The style is recognised for primarily using a more "classical" one-handed grip and high guard, commonly found in imagery of the 18th and 19th century. Although a two-handed grip is also used, which uses moulinets and bears some resemblance to jogo do pau, bastone Siciliano and older French baton styles. It also contains unarmed techniques such as kicks (mostly below the belt), slaps, punches and gouging.

Along with the rince an bhata uisce bheatha ('dance [of] the whiskey stick') style of the Doyle family, and Antrim stick (bataireacht Aontroma), maide bata is one of the only known traditional Irish stick styles still alive today.

History

It is not known exactly when the style was created. It is known that the first one to practice this art was an Irishman from Antrim (now located in Northern Ireland) nicknamed and renowned in his area as a famous stick fighter. The techniques were transmitted to his son, who also became a famous stick fighter, and to his grandson and great-grandson. The fourth and current inheritor of the art (name kept private to his demand) chose to open the teachings to people outside of his family in the mid-2000s, and is the first in Ireland to do so.

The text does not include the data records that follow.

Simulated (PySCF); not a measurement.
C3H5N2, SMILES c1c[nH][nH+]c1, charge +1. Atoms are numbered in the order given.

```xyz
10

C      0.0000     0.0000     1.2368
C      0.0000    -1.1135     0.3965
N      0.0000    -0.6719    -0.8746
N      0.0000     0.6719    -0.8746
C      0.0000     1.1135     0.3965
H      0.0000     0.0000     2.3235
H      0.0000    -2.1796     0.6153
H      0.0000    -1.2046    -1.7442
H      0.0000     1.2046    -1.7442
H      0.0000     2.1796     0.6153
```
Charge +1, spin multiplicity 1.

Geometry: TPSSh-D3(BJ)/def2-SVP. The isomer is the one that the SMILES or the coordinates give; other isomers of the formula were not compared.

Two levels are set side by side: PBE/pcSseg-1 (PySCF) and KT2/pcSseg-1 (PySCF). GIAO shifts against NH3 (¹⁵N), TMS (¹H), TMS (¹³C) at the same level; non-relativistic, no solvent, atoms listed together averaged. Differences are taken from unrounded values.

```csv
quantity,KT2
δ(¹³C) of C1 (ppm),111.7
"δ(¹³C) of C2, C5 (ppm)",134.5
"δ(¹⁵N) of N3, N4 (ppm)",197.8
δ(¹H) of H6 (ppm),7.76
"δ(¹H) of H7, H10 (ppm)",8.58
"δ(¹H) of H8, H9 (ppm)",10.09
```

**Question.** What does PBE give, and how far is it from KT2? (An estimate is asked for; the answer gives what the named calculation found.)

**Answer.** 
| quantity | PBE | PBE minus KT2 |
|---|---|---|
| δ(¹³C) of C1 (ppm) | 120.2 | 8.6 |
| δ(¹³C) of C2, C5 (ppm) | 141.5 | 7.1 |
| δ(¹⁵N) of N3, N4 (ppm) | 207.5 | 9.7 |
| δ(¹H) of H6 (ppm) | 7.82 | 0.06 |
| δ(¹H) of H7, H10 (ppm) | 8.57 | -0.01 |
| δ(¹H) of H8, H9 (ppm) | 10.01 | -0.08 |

All of these students then chose to regroup under the name An Maide Bata, and each one practices and teaches the techniques in his own way, as the original teaching methodology was meant for one on one instruction. To avoid confusion, each of these group created a separate school under the same organisation. As of 2010, the name was changed to An Maide Mear, which was deemed more accurate.

Sanders school

The An Maide Mear Eire Irish Stick school is headed by William Sanders in the United States. It is taught in person or using a distance-learning course. Sanders has researched various Irish stick methods, and uses old Irish sean nos music for timing and foot work. Sanders also teaches silat but has not mixed it with the Irish stick.